'Remember me, but ah, forget my fate.' It is with these words that the queen of Carthage dies, in Henry Purcell's Dido and Aeneas. The Trojan hero has just left her in order to establish a new empire in the territory of Italy. Dido dies of a broken heart, but not before first singing one of the most iconic lamentos in the history of opera. The story from Virgil's Aeneis is told here by Purcell's librettist Nahum Tate, who gave free rein to his imagination. Thus, the love between the protagonists is not thwarted by the gods, but by a sorceress and her witches.
While there may have been some static on the line between Virgil and Tate, how intelligible are their heroes and gods for us today? Do they whisper to us from an irrevocable past, when women died of love and heroes wavered between heart and fatherland? And what can Purcell's opera in miniature – the origins of which have been lost to the sands of time – tell us today? Questions such as these inspired the Hungarian director David Marton to explore.

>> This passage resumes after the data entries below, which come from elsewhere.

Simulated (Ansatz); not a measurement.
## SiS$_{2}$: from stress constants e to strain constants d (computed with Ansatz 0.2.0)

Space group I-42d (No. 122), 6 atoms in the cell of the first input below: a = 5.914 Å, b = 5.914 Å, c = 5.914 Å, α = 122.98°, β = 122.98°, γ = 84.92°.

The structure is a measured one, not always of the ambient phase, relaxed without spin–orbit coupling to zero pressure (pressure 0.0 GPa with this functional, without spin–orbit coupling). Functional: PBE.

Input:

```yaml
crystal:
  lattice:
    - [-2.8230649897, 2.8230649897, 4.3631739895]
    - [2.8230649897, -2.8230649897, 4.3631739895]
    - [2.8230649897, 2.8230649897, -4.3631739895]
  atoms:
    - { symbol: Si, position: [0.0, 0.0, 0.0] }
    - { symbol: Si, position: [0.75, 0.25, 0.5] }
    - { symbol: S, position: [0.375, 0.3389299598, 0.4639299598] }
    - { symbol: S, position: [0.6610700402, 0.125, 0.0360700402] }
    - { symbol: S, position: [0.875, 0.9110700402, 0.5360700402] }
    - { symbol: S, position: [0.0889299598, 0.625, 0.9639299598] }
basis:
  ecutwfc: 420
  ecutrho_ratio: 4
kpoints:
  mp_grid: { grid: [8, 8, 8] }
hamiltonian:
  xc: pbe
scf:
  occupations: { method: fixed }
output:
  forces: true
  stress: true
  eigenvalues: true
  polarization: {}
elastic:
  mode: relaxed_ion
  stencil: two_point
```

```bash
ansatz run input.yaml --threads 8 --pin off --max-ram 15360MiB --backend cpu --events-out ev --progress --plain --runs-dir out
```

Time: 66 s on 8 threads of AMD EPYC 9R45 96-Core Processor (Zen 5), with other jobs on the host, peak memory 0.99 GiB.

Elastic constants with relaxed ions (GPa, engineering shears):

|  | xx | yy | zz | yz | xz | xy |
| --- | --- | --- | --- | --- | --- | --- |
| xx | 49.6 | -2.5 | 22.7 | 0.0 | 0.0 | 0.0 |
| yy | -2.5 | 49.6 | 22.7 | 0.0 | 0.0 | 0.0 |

Dido and Aeneas analyses our relationship with time. Together with B'Rock Orchestra and a colourful cast of singers and actors, Marton traces the roots of a centuries-old story, and adds a new chapter. Purcell's score is performed along with spoken lines taken from Virgil, while new music by composer-guitarist Kalle Kalima builds a bridge between the 17th and 21st centuries. Now and then, vocal artist Erika Stucky intervenes as an agent provocateur. The tectonic plates that make up this production collide and give rise to a new landscape in which time stands still. In the process, a universal bedrock of humanity is effortlessly exposed.